Instead of suggesting a boost in interest rates, which would be a normal response to inflation running above the 2.0% target, the Fed keeps promising low interest rates into the foreseeable future, along with repetitive suggestions of possible renewed purchases of U.S. Treasury debt, actions that run counter to containing inflation. This “inflation targeting” effort primarily is pabulum for those in the markets who think the Fed really would move to contain inflation at the cost of impairing already-fragile banking-system solvency. The Fed’s primary function remains keeping the banking system afloat, at any cost.


NOTE: The PCE deflator is the heavily massaged and modeled inflation rate for personal consumption expenditure, published on a monthly basis by the Bureau of Economic Analysis (BEA), and quarterly as part of the GDP release. The monthly series, which is a surrogate measure of consumer inflation—fully substitution and hedonic-based—currently is yielding the lowest annual consumer inflation rate of the major series (see the preceding graphs of the PCE deflator versus the CPI-U and the C-CPI-U. Unlike the more widely followed CPI-U measure, which never is revised and is published on a seasonally unadjusted-basis, the PCE deflator is heavily revised for many years following initial reporting, and it is available only on a heavily-massaged, seasonally-adjusted basis.
NEW ORDERS FOR DURABLE GOODS (February 2012)
Real Durable Goods Orders Have Yet to Recover Pre-2001 Recession Highs. Adjustment for the impact of highly volatile aircraft orders and for the effects of higher prices on new orders for durable goods are addressed in today’s (March 30th) Commentary. As graphed in the Economic Update section, we are pleased to introduce smoothed and inflation-adjusted graphs for the new orders for durable goods series.
There is no fully appropriate inflation measure available for deflation of the durable goods series. The one used here is the PPI’s inflation measure for finished goods capital equipment. The problem with that measure is in the hedonic quality adjustments to prices, where nebulous “quality improvements,” which cannot be measured directly and are not consistently applied to all products, are modeled in incredibly imprecise efforts by the government to reduce reported inflation versus real-world experience. The same issues are part of the methodological problems that significantly understate the CPI and GDP implicit price deflator inflation measures.
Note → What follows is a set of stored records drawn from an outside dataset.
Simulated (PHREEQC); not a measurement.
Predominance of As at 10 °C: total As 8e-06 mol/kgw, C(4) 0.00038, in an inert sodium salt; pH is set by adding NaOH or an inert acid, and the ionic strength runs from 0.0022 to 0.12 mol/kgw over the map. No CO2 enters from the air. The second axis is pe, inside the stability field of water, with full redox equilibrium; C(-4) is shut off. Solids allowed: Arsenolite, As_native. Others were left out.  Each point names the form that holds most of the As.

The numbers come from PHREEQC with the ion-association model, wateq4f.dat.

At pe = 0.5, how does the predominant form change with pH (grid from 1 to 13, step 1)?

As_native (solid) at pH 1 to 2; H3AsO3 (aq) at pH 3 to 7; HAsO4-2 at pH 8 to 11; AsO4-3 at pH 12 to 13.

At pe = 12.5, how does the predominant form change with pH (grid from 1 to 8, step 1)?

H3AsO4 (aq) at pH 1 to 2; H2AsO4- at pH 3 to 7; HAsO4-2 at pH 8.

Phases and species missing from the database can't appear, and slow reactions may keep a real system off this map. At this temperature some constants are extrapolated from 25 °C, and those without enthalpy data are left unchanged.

Nonetheless, the inflation measure used here is official reporting. Deflated accordingly, the real (inflation-adjusted) new orders for durable goods level in February 2012 was 9.8% below the pre-2001 recession peak, on a six-month moving-average basis. With no smoothing, the monthly level in February was 17.7% below the pre-2001 recession peak.
In terms of smoothing, the graphs reflect a six-month moving average, as well as the raw monthly data, and the detail also is graphed net of nondefense aircraft orders, a significant cause of month-to-month volatility in the series.
Official Reporting. The Census Bureau reported March 28th, that the regularly-volatile, seasonally-adjusted new orders for durable goods in February 2012 rose by 2.2% (up by 2.8% before prior-period revisions), after a revised 3.6% (previously 4.0%) decline in January. Net of the effects of rising nondefense aircraft orders, orders were up by 1.9% for the month.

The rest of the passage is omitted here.